Two in five sales are now made via social media

Thirty-eight per cent of sales are now being made via social channels, according to the PayPal mCommerce Index 2019, which was released today.

Social commerce is growing rapidly in Australia, with 18 per cent of surveyed businesses now selling via social media, which is an increase of 38 per cent year on year. An additional 21 per cent of businesses are intending to sell via social channels within the next six months.

This is good news for consumers, who are very active when it comes to shopping via social media, especially the younger generation with 38 per cent of Gen Z consumers and 36 per cent of Gen Y consumers purchasing via social media in the last six months.

Selling and shopping via social channels has experienced rapid growth as the line between social media and e-commerce continues to blur, explains Libby Roy, PayPal Australia managing director.

The incredible amount of time people spend―especially younger people―on social media has positioned social commerce as the biggest trend we’ll see in online commerce over the next five years, she says.

“Thirty-eight per cent of Generation Z social shoppers buy on social channels at least weekly, almost double the frequency of the average social shopper (21 per cent).

“The rapid rise of social commerce highlights the growing complexity of modern retail and the pressure on brands to effectively deliver omnichannel sales and marketing across all devices, applications and platforms.  With Gen Y and Gen Z almost constantly connected, mainly on social channels, and on track to become the largest consumer generation, the importance of social commerce is obvious.”

When it comes to purchasing products, environmental, fair trade and ethical considerations are increasingly important for consumers. In fact, 55 per cent of respondents were identified as conscious consumers.

Australian businesses are attuned to this changing consumer sentiment with three quarters (75 per cent) agreeing that businesses need to adapt to consumer demand for more ethical products and services and 62 per cent saying that an increasing number of customers make purchasing decisions based on the values they think a company holds.

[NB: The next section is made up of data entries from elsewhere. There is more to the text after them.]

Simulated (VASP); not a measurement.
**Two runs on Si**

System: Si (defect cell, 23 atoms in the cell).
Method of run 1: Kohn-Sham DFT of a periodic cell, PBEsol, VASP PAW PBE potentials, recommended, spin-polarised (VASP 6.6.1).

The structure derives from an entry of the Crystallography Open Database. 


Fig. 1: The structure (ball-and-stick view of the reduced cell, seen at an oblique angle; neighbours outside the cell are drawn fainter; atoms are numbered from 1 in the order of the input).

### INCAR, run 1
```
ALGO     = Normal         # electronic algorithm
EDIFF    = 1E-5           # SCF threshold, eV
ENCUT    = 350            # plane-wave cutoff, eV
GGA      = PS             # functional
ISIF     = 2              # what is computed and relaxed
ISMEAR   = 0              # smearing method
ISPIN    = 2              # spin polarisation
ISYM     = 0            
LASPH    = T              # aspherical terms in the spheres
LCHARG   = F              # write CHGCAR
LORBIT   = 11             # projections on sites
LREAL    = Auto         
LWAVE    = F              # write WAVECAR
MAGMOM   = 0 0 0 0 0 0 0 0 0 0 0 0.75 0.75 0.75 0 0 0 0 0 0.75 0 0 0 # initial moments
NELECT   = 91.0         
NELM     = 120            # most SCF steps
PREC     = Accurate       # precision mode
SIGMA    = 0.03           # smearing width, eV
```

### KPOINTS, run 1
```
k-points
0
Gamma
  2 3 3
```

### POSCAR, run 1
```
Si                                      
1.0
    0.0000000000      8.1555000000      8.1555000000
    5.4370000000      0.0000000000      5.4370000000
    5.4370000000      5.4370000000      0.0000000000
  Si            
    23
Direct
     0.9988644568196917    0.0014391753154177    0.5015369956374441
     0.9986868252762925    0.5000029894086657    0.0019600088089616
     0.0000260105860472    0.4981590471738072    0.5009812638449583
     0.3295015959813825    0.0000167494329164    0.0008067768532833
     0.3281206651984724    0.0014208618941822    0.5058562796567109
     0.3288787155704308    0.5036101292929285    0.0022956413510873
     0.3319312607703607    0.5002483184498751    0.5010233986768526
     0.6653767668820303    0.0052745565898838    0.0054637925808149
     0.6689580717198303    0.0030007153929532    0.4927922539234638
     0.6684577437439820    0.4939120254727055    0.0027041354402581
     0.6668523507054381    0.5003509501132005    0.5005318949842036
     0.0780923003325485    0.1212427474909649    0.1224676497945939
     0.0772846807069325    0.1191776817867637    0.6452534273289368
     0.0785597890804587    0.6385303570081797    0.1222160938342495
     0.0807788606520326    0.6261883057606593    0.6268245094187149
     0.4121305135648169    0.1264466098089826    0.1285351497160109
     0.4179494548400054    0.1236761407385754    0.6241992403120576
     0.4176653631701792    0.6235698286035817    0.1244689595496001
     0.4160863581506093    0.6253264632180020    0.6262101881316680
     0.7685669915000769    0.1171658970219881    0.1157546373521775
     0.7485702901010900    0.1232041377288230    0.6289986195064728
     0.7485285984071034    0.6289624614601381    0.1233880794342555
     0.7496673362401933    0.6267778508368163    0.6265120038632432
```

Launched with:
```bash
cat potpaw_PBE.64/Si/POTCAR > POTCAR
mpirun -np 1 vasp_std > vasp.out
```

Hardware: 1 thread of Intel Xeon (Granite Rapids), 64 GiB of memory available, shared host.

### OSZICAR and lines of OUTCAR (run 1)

“Australians, more than ever, are looking beyond the label to the impact their purchases have―environmentally, socially and in terms of fair-trade. With 55 per cent of Australians displaying conscious consumer behaviours, customers want more ethically produced and environmentally friendly products. Every buying decision has the power to change the world a little and I believe we’re seeing the beginning of a shift to sustainability, being driven primarily by the young,” adds Roy.